It’s an election season whodunit: Who is paying for the campaign mailers cluttering Miami Beach mailboxes?
Mayoral candidate Michael Góngora says it’s not him, despite the fact that one of the groups paying for attack ads is connected to his mother and his former campaign manager.
Góngora has also been the target of nasty mailers, but tracing who’s behind those has proven difficult. A Kentucky company is listed in state records as the main funder of those ads, but a lawyer for the company says that’s absolutely not true.
The result of all this shadiness: When voters go to the polls to select a new mayor and three new commissioners on Nov. 5, they can’t be sure which candidates are supported by which businesses, industries, lawyers, lobbyists, developers or factions.

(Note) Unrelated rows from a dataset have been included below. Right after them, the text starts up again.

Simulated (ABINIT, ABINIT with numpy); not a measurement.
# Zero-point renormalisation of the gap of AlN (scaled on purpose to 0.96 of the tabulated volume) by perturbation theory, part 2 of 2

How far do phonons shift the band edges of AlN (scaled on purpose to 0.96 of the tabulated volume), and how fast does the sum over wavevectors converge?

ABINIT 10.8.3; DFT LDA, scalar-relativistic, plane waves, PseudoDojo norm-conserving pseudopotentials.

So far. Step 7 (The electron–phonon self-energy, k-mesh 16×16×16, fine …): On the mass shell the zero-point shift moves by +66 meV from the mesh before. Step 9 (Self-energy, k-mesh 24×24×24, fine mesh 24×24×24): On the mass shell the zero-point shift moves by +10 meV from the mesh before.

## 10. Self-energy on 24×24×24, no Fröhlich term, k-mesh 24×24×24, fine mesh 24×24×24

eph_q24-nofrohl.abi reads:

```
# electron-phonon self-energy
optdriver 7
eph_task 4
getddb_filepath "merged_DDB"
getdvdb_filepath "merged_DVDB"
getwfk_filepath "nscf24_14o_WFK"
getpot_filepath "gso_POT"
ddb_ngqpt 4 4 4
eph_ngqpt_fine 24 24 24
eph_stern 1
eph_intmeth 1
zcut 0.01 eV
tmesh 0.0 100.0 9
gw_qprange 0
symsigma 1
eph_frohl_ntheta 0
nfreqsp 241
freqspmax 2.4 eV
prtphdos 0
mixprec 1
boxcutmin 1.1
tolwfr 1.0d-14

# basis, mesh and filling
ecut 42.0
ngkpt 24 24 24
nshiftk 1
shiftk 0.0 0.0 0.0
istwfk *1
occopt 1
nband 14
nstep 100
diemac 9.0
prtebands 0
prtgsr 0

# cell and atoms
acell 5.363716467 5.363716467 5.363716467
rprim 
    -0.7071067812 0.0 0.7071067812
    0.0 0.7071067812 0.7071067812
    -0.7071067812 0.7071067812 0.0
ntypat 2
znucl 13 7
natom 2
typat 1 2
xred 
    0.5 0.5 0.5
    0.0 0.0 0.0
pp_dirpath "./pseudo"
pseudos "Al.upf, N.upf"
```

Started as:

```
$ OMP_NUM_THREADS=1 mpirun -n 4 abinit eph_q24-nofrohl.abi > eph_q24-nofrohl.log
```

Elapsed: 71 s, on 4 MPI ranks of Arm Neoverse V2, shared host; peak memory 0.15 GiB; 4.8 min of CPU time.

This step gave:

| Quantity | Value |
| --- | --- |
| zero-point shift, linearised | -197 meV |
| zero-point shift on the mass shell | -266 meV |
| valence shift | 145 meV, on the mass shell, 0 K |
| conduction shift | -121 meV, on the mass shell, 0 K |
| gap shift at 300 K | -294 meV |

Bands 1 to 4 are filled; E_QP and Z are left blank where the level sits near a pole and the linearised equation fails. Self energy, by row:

Attack ads are nothing new when it comes to politics. More and more, the groups that pay for these ads are not the candidates themselves, but third-party entities such as electioneering communication organizations, or ECOs. These ECOs provide a way around Miami Beach’s campaign finance laws, which are some of the strictest in the county.
The city prohibits lobbyists, real estate developers and city vendors from contributing “directly or indirectly to a candidate, or to the campaign committee of a candidate.
However, according to state laws regulating ECOs, “an expenditure made for, or in furtherance of, an electioneering communication is not considered a contribution to or on behalf of any candidate.”
Two electioneering organizations have been particularly active in the Miami Beach mayoral race, where Góngora, businessman Philip Levine and entertainer Steve Berke are competing for the seat.
One of the ECOs is called Citizens for Fiscal Responsibility. It has taken aim at Levine.
Citizens for Fiscal Responsibility is registered to Góngora’s former campaign manager, according to state records. The ECO has raised all of its money — $27,160 — from a business in Nevada, according to its finance reports.
The Nevada business, the Women’s Leadership Conference, listed Góngora’s mother as the registered agent, until recently. The president, director, treasurer and secretary of the Nevada company were all listed as Randy Hilliard, Góngora’s former campaign manager.
Because it’s a private company, there’s no telling where the Women’s Leadership Conference came up with all the money it donated to the Florida ECO. Sandra Millard Page, Góngora’s mother, did not return multiple calls for comment. Neither did Hilliard.
Góngora’s opponents say the Nevada corporation is a front to funnel campaign contributions to Citizens for Fiscal Responsibility, without having to reveal who the donors are.
“Talk about a shell game and hiding the money,” said election lawyer J.C. Planas, who is working with the Levine campaign.
Góngora says that’s not true and he has no affiliation to the outside entities.
Góngora also has been on the receiving end of negative campaign mailers. The ECO responsible for those ads is called Citizens United For Truth. According to finance reports filed in Florida, $150,000 out of $170,000 raised by Citizens United for Truth was donated by a company called Serpentine Holdings, which is in Kentucky.